ASM Consortium Effective Operations Practices and Process Safety
The ASM Consortium’s mission is to empower and enable operating teams to manage their plants proactively to maximize safety and minimize environmental impact while allowing them to operate their plants optimally. Prevention, early detection, and mitigation are key elements to managing abnormal situations in order to reduce unplanned outages and process variability that increase production, safety, and environmental risk to plant employees and local communities. While the consortium recognizes that mechanical integrity is important to process safety, its focus on the operations team has led to an emphasis on operational integrity and human reliability to reduce the likelihood of abnormal situations and ultimately improve process safety as well as plant performance.
The relation between ASM and process safety can be illustrated with a safety pyramid (Fig. 1). At the bottom of the pyramid, unsafe behaviors can lead to near-miss events that have the potential to become process-safety incidents.
Operational Failures and Human Reliability
In an effort to improve the understanding of the impact of ineffective operations practices and management systems on operations and process safety, the ASM Consortium conducted a systemic root-cause analysis of existing major-incident reports. Thirty-two incident reports were gathered from public documents and from consortium member companies. The study team defined an operations failure as a practice flaw that, if corrected, could have prevented the incident or mitigated its impact. While several of the reports were from the oil and gas sector, the majority of the incident reports were from the downstream and chemicals sectors.
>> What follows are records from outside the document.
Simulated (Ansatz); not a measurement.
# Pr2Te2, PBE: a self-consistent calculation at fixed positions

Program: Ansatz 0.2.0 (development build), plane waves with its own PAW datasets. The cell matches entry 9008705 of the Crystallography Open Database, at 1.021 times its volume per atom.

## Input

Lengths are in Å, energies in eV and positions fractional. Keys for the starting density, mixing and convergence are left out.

Table 1 shows the top 10 common failure modes across all 32 incidents. The failure modes (first column) are presented as methods of redressing the problems, and these are rank ordered on the basis of the frequency of occurrence across the incident reports—that is, with the most frequent at the top and the least frequent at the bottom. The observed frequency of each failure mode is listed in the second column. The last column of the table shows the percent contribution of each failure mode relative to all observed failure modes across the sample of incident reports. The top 10 failure modes accounted for 70% of the total number of failure modes across all incident reports. The top three failure modes were hazard analysis and hazard communication, first-line leadership, and continuous-improvement systems, which accounted for 38% of the failures identified. Each operations failure was categorized in terms of failure of one of the effective operations practices, such as ineffective first-line leadership.
Case Studies
Effective Communications: Structured Checklist for Effective Shift Hand-over. In this case study, the benefits of a structured shift handover were evaluated, and minimum requirements for an effective handover were identified. The main difference between the two structured logbooks evaluated was that the checklist-integrated logbook had an additional 16 subcategory items (i.e., checklist items) within the main logbook categories for operators to consider when making logbook entries, compared with the two additional subcategories found in the current site semistructured logbook. Specifically, the study examined the relative effectiveness of operator communications at shift handover when using an integrated checklist and structured logbook compared with using a structured logbook alone. The study conclusion was that the use of the checklist-integrated logbook to organize the shift handover increases the effectiveness of communication.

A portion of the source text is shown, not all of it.